A Step-by-Step Guide to Buying Your First Home
Being financially ready to buy your first home is a major milestone, and while it's incredibly exciting to tour properties, the process can often feel overwhelming. There's so much you'll need to learn along the way, including everything from calculating budgets and finding an agent to organizing inspections and paying closing costs. As a first-time homebuyer, the process can feel daunting. Luckily, with a little forethought, careful planning, and smart budgeting, buying a home doesn't have to be stressful at all. To ensure you understand all that's involved, three experts share the entire process—from start to close—that you'll need to prepare for when buying your first home.
Calculate your budget.
Determining how much house you can afford is the most important thing you need to do once you decide you're ready to purchase a home. Everything from your future home's square footage to where it will be situated depends on this number. Make sure you have enough saved up to cover the down payment and other related fees such as closing, realtor, and inspection costs. Whatever you do, don't overextend yourself. It's crucial to make sure you have a few months' worth of savings, too. "The first step is getting your [financial] foundation in good order. So you should have a fully-funded emergency fund," says Lauren Anastasio, certified financial planner at SoFi. "That means having somewhere between three to six months' worth of essential expenses saved up in cash."

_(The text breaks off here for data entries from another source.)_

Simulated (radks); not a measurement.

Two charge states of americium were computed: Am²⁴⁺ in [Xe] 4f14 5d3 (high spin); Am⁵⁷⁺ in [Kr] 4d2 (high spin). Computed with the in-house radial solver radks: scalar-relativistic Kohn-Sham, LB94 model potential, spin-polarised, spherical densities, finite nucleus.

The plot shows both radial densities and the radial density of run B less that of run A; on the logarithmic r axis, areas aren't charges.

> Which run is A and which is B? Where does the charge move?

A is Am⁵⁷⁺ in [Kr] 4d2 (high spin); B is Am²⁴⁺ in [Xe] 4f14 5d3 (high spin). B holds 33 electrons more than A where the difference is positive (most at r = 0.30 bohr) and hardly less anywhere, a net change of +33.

Anastasio says that you really need to have a nest egg to rely on during financial emergencies, which is crucial to keeping you out of debt and in your home should the unexpected happen. While these funds can be used to cover unexpected home expenses, like a blown hot water heater or a central air conditioning repair, the goal is to maintain a cash cushion that will help you cover home expenses should you fall ill or lose your job.
Prequalify for a mortgage.
Shopping around for a mortgage will help you to figure out what your options are for financing your potential home. While prequalification doesn't mean you're formally approved for a loan, it will give you an idea of how much lenders might be willing to loan you. What's more, most sellers won't entertain offers from people who aren't prequalified so make sure you don't forget this part of the process. "Getting prequalified is so important," says Kristina Morales, realtor at BHHS Professional Realty. "It prevents you from falling in love with a house that either you're not able to afford—or it opens up additional inventory for you."
Pick a real estate agent.
Many may wonder whether buying a home with the help of a real estate agent is worth it. The short answer is yes. Real estate agents help you to find a home in your price range and negotiate the entire purchase and complete your paperwork. "Overall, it's always best to work with a real estate agent," says Morales. "The negotiation skills that a real estate agent brings is [a] huge help and they add a lot of value to the process [of buying a home]."
Make an offer.
Once you find your dream home, it's time to make an offer. Just remember that, especially right now, time is of the essence. In a seller's market, which is what we're experiencing today, there is less inventory than there are potential homebuyers. This means sellers can list their homes for more money and generally see multiple high-quality offers at once. In order to be competitive, you may need to offer more money than the home is worth, and you'll need to do so quickly. "When you begin your home purchasing journey, there will be higher home prices due to the demand, the potential for multiple offers, and offers well above the list price," says Christian Wallace, head of real estate services at Better. You'll want to factor these points into your overall budget. If your offer is accepted, be prepared to make a good-faith deposit to show the seller that you're committed to buying that particular home.
Contribute a down payment, but remember that it doesn't have to be 20 percent.
When making a down payment, experts used to recommend putting down at least 20 percent to avoid having to pay what's called private mortgage insurance. But if you're unable to afford it, you can still put down a smaller amount as long as you can afford the higher monthly mortgage payment. "Once upon a time, people wanted 20 percent down on a home. And that's still an ideal scenario, so if you have 20 percent down, good for you, because now you can reduce your overall costs by having that type of down payment," says Anastasio. "However, most people are not going to have that type of capital. So the good news is you don't have to wait until you have 20 percent—you probably need to save closer to about 9 percent to 10 percent of the purchase price, to have the cash you need to go through the transaction."
Have the home inspected and appraised.
Lenders will require that you get the home appraised before giving you a mortgage as a way to protect their investment. "Whether you're buying a house or looking to refinance, knowing the property's actual market value through an appraisal is an essential stage of the mortgage process that occurs during the processing phase," says Wallace. "Appraisals ensure that the home's value does not exceed your loan amount."
Wallace also says that it's important to get your home inspected so that you know the true state of the house. "A home inspection is a review of the overall condition of a home. It's a worthwhile step because it can help you catch costly issues or needed repairs before moving forward with a sale," says Wallace. "Depending on what's found, you may choose to request repairs, renegotiate, or cancel the purchase agreement altogether."
Close on the home.
The last step is closing on the home, which involves a lot of paperwork. This will be your chance to closely review everything to make sure it's all in order before signing. A closing agent will oversee this process, and the cost of these professionals can vary depending on your location.